Eighty percent of students in the U.S. wouldn't work in a corporation whose values they don't share, indicated Alfons Sauquet, President of the Academy of Business in Society, a global network of over 100 multinational companies and business schools working towards a sustainable future. "In IKEA we created the 100 percent rule", stated Greg Priest, Head of Sustainability Policy at IKEA. "It's not about reducing the impact, because if we continue we won't exist in 30 years. We focus on the positive impact we can and must make through our business. If you set a goal for 90 percent, people will find the 10 percent. Our 100 percent rule is difficult - but it drives innovation. We think of the future, and know that we need radical changes, a change in our mindset."
In line with the focus on positive impact, the creation of the Flourish Prizes was announced at the Global Forum. The Prizes will showcase and reward businesses innovations that are profitable while meeting some of the Sustainable Development Goals.

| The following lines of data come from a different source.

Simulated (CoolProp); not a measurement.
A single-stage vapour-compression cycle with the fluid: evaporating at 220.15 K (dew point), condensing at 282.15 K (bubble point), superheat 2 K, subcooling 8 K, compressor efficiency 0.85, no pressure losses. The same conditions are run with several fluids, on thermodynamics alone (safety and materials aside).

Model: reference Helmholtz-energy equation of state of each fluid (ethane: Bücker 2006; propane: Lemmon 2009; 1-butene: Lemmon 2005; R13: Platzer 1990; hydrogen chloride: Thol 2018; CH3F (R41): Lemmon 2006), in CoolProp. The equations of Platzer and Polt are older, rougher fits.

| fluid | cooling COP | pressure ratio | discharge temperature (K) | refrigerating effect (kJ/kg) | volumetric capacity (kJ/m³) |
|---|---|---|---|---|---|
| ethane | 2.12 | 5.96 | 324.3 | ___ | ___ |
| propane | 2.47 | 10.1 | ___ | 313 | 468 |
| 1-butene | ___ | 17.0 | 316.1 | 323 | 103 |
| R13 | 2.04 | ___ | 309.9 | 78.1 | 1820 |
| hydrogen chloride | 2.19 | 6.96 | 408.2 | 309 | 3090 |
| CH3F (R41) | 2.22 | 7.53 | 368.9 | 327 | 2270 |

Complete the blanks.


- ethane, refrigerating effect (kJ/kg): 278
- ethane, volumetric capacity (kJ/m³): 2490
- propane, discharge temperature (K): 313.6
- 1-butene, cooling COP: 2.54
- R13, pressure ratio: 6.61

The Global Forum, organized by the Principles for Responsible Management Education (PRME) initiative, was followed by the General Assembly at the UN Headquarters, where over a thousand participants listened to Secretary General Ban Ki-moon observing that business and sustainability agenda are converging, and "not through charity, but as a pipeline thriving in responsible business." The proof is to be seen in many places, not least in the US$ 53 trillion in assets abiding by the Principles for Responsible Investment, or in the publicly stated aim for 100 percent of renewable energies by 2020, and 0 percent deforestation goal, shared by Nestle's CEO Paul Bulcke.
"Individuals move mountains when collaborating", said Georg Kell, Director of the Global Compact. "We cannot stand by and wait for things to happen". And Paul Polman, CEO of Unilever, added: "This is our moment to change the course. And yes, it always seems impossible."
I thought of the visioning exercise that the Dean of the Business School in Lausanne invited us to. It may be possible, if we can dream it. Imagine.